However, other conventions may not readily be amended so as to permit a similar solution. In order to due with the shortfalls of terrorism coverage in shipping, the International group of P&I clubs may establish a separate sub-club which is specialized in the terrorism coverage. Only the shipowners who used to purchase terrorism insurance join this ‘terrorism club’. The shipowners will be required to pay a higher premium (call) as member fee.

This club is just like the P&I clubs, which the shipowners grouped together to insure each other terrorism risk on a mutual non-profit making basis, for their third-party liabilities. Government could be liable for part of the losses caused by terrorism. It is because government should maintain security in the county. It there is terrorist attack, it is the government neglect to protect the citizens and their capitals. For instance, if there is a negligence on checking a container with weapons, so that the container ship exploded at commencement.
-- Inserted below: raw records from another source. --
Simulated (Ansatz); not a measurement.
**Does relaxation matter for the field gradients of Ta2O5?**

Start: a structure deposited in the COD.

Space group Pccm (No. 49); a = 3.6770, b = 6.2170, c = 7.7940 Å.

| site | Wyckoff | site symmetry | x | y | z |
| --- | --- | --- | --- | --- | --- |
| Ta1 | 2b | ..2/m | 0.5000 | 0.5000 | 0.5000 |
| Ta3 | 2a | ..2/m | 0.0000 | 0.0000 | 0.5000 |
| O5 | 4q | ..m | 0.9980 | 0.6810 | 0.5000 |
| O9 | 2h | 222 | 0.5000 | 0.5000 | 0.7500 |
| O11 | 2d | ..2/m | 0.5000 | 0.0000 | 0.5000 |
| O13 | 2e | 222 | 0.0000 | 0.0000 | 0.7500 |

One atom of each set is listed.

Then, part the losses might be cover by government. In addition, an aggressive policy made by the government might also caused terrorist attack. So, government might bare 10% of a terrorism loss if the loss is higher than a specific amount of claims, eg. US$2 billion. Marine Terrorism Insurance, which may cause a serious loss of capacity in the insurance market, is being scared in the market. It is difficult for the brokers the find the terrorism coverage for the shipowners.

The implementation of the Athens Convention in mid-2008, will require the shipowners to buy a compulsory insurance so as to obtain a ‘blue card’, otherwise the ship will not allow to trade. As a result, shipowners are concerning the shortfalls in the terrorism coverage might greatly affect their operation. As the losses claim of a marine terrorism insurance must be great, an estimated figure shows that the total loss of a cruise ship with all hands at US$3 billion.

Shipowners must buy a terrorism coverage to limit their liabilities and to guarantee the security for the passengers and customers, so compulsory insurance of terrorism is necessary. Athens Convention is producing a solution to solve the shortfalls. Their formula is to separate a marine insurance policy into two parts, terrorism and non-terrorism, so that P&I clubs can cover part of the risk which is not cause by terrorism. However, there are problems for those companies covering the terrorism risk, as some of the risks are still uninsurable.

It indicates that those insurance companies are still unwilling to provide terrorism coverage. In long term, the International Maritime Organization and the other Conventions should find another solution to solve the problem. We recommend the P&I clubs to establish an separated international mutual pool for the shipowners to join. The government should also help to maintain a peace and safety environment for the marine trade. If necessary, they could be a insurer for the terrorism coverage in the future. Then, the problem of the shortfalls in terrorism coverage could be solved.